Reflections on over-engineering: Cozy
The Good
We were processing over $100m/mo in rent at Cozy, nearly all of that on the 1st of the month. We were able to do that in a Ruby monolith by maintaining a disciplined programming team, with thorough automated tests and monitoring. Every time we had a performance issue, we fixed it, whether it was adding indices, redesigning queries, or building auxiliary systems like for better parallelization.
I consider Cozy’s payment system an example of appropriately-complex engineering. It wasn’t under-engineered then glued together with hacks, it wasn’t over-engineered and then had a bunch of stuff that didn’t work. We were diligent and rigorous. We carried this discipline to all parts of Cozy’s code base and it paid off.

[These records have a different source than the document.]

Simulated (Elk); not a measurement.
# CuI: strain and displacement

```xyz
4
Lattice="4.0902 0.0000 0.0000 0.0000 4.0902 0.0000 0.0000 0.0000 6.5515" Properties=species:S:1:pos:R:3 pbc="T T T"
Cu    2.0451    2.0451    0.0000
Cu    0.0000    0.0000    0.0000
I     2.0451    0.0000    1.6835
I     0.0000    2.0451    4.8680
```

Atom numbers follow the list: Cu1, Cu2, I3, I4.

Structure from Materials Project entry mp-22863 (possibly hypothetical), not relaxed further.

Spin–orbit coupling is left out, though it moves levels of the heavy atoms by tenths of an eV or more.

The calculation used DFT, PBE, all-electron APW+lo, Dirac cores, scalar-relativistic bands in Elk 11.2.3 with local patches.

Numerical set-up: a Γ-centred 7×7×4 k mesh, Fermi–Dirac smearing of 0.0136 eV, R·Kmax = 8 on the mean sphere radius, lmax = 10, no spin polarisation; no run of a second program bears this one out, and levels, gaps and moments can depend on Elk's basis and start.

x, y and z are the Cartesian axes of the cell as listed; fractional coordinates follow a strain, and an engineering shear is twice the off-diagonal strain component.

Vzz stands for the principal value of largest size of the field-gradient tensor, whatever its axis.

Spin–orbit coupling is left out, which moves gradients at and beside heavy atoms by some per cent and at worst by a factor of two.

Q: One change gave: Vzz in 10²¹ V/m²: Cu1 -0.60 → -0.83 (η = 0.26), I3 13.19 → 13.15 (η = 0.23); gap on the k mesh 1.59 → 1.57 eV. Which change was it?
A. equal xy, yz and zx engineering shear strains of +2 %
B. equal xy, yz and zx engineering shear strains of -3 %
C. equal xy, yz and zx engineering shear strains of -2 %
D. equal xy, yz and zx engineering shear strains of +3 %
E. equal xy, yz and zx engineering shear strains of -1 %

The payments system was necessarily complex from a logic perspective, but not a technical one. I believe it could have scaled another order of magnitude in volume without any sort of technical redesign. The work done on the payments system was not spent wrestling with complexity that did not reflect the innate complexity of the problem being solved.
The Bad
On the other hand, Cozy was running its monolith directly on AWS. This required one full-time Operations (DevOps) Engineer at a minimum, and eventually a second for redundancy. We easily could have run our entire setup on Heroku, which would have given us better tooling and more features. I would have done this, too, but it turns out the value of our first Ops Engineer was immense outside of Ops (he is the first to point out this “host it in Heroku” situation btw).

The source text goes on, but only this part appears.